5 of 5 people found the following review helpful:
5.0 out of 5 stars A great book on an important topic, 31 July 2005
By Ann G. Serow - Published on Amazon.com
This review is from: Carry Me Back: The Domestic Slave Trade in American Life (Hardcover)
I read Steven Deyle's book, Carry Me Back, on the recommendation of a review by Benjamin Schwarz in the June 2005 edition of the Atlantic Monthly. Schwarz praised Carry Me Back as "a fine book - by far the best work to date on the subject." Schwarz also pointed out that Deyle "takes a broad view" of the domestic slave trade and "he approaches the subject with nuance." I found the book persuasively argued and a pleasure to read. Although my doctorate is in political science, I am a history teacher and I strongly recommend Carry Me Back to any student of US history.

4 of 4 people found the following review helpful:
5.0 out of 5 stars Great Book, 5 Sep 2006
By pj - Published on Amazon.com
This review is from: Carry Me Back: The Domestic Slave Trade in American Life (Paperback)

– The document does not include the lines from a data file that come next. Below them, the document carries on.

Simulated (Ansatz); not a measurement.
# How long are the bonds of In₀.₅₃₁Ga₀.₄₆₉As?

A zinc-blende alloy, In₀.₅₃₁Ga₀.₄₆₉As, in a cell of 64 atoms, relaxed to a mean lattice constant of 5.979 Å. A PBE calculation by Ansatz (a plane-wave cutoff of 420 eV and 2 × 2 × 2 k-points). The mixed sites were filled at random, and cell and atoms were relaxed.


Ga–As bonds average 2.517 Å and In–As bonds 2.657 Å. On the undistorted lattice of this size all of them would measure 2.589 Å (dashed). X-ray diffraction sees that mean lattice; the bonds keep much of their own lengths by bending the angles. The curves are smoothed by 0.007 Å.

I picked up Carry Me Back based just on the subject and I expected a kind of standard treatment of slave trading as a business: so many people were sold to such and such states etc. This book does contain some of that but it has much more. Carry Me Back has an important argument about the nature of American slavery and sectionalism within the South. The book puts the slave trade at the center of American slavery showing how the money generated by the trade both reinforced slavery and led to doubts about its future. Deyle also shows how the increasing commodification of slaves altered the very way in which slavery was perceived by slaveowners and non-slaveowners. This is a must have for anyone who wants to understand American slavery.